Case ID: ad2d_150/html/0797-01.html
Source: Caselaw Access Project
Author: {"author": "", "license": "Public Domain", "url": "https://static.case.law/"}
Date Created: 2024-08-24T03:29:51.129683

The People of the State of New York, Respondent, v David Gorman, Appellant.
   Appeal by the defendant from a judgment of the County Court, Suffolk County (Tisch, J.), rendered May 29, 1986, convicting him of murder in the second degree (two counts), upon a jury verdict, and imposing concurrent sentences of 25 years to life.

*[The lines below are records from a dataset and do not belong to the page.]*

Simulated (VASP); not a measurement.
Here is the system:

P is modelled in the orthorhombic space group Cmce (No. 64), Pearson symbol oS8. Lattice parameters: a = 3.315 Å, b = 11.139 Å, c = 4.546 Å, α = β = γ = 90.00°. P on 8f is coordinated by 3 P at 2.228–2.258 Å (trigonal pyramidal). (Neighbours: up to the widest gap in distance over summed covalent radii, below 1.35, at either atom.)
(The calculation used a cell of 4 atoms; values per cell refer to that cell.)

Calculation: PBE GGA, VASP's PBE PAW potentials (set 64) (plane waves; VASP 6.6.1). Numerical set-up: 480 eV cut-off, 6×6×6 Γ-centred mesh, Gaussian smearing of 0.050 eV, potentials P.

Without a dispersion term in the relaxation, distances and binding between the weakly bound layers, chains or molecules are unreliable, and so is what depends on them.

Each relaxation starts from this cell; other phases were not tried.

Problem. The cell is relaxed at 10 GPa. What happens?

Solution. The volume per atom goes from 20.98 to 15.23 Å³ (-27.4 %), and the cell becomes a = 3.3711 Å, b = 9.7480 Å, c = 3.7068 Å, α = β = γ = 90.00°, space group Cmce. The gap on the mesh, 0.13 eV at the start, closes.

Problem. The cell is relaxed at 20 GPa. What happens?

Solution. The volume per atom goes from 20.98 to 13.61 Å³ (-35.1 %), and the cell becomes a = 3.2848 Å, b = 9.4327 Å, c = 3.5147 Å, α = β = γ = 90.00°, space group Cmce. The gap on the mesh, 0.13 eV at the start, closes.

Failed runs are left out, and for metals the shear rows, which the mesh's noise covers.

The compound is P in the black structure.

Ordered that the judgment is affirmed.

Contrary to the defendant’s claims, the County Court properly ruled admissible those portions of a conversation between the defendant and his wife, which were made in the presence of two police officers, and were therefore not made in reliance upon the marital relationship (see, CPLR 4502, 4512; People v Ressler, 17 NY2d 174, 179, rearg denied 17 NY2d 918; People v Melski, 10 NY2d 78, 82). Statements made by the defendant’s wife to the probation officer which were contained in the probation report were not referred to by the court at the time of sentencing and did not prejudice the defendant. The court’s charge regarding the law of attempted rape, including that it was no defense that the victim was dead if the defendant believed the victim was alive at the time of the attempted rape, tracked the language of the statute and was proper (see, Penal Law §§ 110.00, 110.10; cf., 2 CJI[NY] PL 110.10, at 48; see also, People v Davis, 72 NY2d 32, 37; People v Dlugash, 41 NY2d 725, 735; cf., People v Crampton, 107 AD2d 998, 1000-1001). Finally, in light of the defendant’s brutal attack upon a stranger, and his subsequent attempts to protect himself by hiding his culpability, we find the court’s sentence of 25 years’ to life imprisonment a proper exercise of discretion and decline to reduce it in the interest of justice (see, People v Guevara, 134 AD2d 518, 519, lv denied 71 NY2d 897; People v Suitte, 90 AD2d 80). Bracken, J. P., Fiber, Spatt and Rosenblatt, JJ., concur.